# Two ways to localize a ring using a prime ideal

I was reading the part about localization of the Introduction to Commutative Algebra of Atiyah-MacDonald and I have a question I was not able to solve.

Let $R$ be a commutative ring with unit $1$ and $\mathfrak{p}$ a prime ideal of $R$. It seems to me that there are, a priori, two ways to use $\mathfrak{p}$ to localize $R$.

## "Classical" way :

I consider the local ring $R_{\mathfrak{p}} := (R - \mathfrak{p})^{-1} R$. The prime ideals of $R_{\mathfrak{p}}$ are the prime ideals of $R$ which do not meet $(R - \mathfrak{p})$ i.e. those contained in $\mathfrak{p}$.

## "Other" way :

Put $S := 1+ \mathfrak{p}$ the subset of $R$ of all the elements on the form $1+ x$ where $1$ is the unit and $x \in \mathfrak{p}$. The set $S$ is closed under multiplication and then I can localize $R$ with respect to $S$ i.e. I consider $S^{-1}R := (1 + \mathfrak{p})^{-1}R$. But this time if I'm not wrong the primes ideals of $S^{-1}R$ are the prime ideals of $R$ which contain $\mathfrak{p}$.

Here's my question : what is the use of the second localization ?

I mean if I want to look at the prime ideal which contain $\mathfrak{p}$ I can look at the quotient $R/\mathfrak{p}$. Is there more information in $S^{-1}R := (1 + \mathfrak{p})^{-1}R$ than in $R/\mathfrak{p}$ ? Or am I completly wrong and these are the same localization ?
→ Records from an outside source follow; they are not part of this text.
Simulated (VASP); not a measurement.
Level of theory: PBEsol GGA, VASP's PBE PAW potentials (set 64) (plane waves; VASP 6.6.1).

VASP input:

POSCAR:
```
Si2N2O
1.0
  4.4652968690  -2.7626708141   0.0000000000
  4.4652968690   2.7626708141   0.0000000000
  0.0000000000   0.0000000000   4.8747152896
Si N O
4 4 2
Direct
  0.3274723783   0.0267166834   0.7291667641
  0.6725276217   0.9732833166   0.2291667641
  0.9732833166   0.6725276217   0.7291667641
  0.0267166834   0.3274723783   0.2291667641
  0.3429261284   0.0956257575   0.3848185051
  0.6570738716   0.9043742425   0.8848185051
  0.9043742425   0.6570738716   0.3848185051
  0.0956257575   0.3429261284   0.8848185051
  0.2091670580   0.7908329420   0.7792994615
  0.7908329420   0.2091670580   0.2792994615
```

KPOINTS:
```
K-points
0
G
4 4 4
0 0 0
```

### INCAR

• Look at exercise 7 on page 44. That might help you a bit along the way. – Arthur Nov 29 '14 at 23:51
• I'm not sure if you can call the second one localization. How can you prove that you'll end up with a local ring? – brick Nov 30 '14 at 0:33
• @brick Localisation is not defined by the local rings it makes. It's defined from the process of introducing inverses of a subset of the elements in a ring. In practice you often get a local ring as a result, but as long as $S\subset R$ contains $1$ and is multiplicatively closed, $S^{-1}R$ makes sense and is called a localisation regardless of the properties of the resulting ring. – Arthur Nov 30 '14 at 1:15

This is a different kind of localization. I have never seen it before, to be honest. And it makes sense for arbitrary ideals, not just prime ideals $\mathfrak{p}$. The prime ideals of $(1+\mathfrak{p})^{-1} R$ correspond 1:1 to the prime ideals of $R$ which are disjoint to $1+\mathfrak{p}$. Prime ideals which contain $\mathfrak{p}$ (which correspond to prime ideals of $R/\mathfrak{p}$) have not much to do with these prime ideals. For example, let $R=\mathbb{Z}$ and $\mathfrak{p}=(3)$. This is a maximal ideal, so there is only one prime ideal containing $\mathfrak{p}$. The prime ideals disjoint from $1+(3)$ are $(0)$ and $(3)$.
An element of $R$ is inverted in $R_\mathfrak{p}$ if and only if its image in $R / \mathfrak{p}$ is nonzero. Also, $R_\mathfrak{p} / \mathfrak{p}_\mathfrak{p} \cong (R / \mathfrak{p})_\mathfrak{p} = (R/\mathfrak{p})_{(0)}$, so localizing at a prime makes the quotient ring into a field.
An element of $R$ is inverted in $(1 + \mathfrak{p})^{-1} R$ if and only if its image in $R / \mathfrak{p}$ is a unit. In fact, this is the largest localization with the property that the canonical map $R/\mathfrak{p} \to (S^{-1} R) / (S^{-1} \mathfrak{p})$ is an isomorphism.